In terms of the formal review criteria for tool/system report:

(1) Quality, importance, and impact of the described tool or system (convincing evidence must be provided).

The DBpedia system/project itself involves a huge combined effort and the work described is (very obviously) of high impact. The described tool/system is free, open, and accessible on the Web.

(2) Clarity, illustration, and readability of the describing paper, which shall convey to the reader both the capabilities and the limitations of the tool.

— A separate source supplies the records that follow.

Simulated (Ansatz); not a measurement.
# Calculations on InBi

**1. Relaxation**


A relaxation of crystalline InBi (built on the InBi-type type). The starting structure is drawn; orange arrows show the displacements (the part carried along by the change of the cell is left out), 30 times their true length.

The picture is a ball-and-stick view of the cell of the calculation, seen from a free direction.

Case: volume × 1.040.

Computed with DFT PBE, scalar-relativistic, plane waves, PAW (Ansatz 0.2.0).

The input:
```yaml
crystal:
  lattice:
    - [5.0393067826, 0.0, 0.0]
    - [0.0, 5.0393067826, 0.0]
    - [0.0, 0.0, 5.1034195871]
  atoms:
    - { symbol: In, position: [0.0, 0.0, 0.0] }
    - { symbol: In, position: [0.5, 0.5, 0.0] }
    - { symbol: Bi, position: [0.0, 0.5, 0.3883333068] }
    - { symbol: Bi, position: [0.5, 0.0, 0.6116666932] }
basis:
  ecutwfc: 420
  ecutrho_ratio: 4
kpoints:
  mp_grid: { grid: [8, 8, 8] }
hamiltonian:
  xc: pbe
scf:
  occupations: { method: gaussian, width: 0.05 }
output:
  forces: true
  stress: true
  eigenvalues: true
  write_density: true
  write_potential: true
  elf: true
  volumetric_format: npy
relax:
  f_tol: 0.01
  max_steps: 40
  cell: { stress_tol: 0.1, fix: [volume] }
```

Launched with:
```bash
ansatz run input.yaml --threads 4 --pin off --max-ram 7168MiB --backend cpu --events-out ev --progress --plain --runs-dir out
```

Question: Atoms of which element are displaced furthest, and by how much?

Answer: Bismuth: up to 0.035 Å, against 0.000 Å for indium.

DBpedia has been published before in a 2009 journal paper, but given the raft of developments in the past few years, I believe that there is more than enough novelty to justify an updated tool/system report. The paper is generally well written and well structured. It provides a lot of detail on various aspects of the DBpedia pipe-line and resulting KB that should be of relevance to many practitioners.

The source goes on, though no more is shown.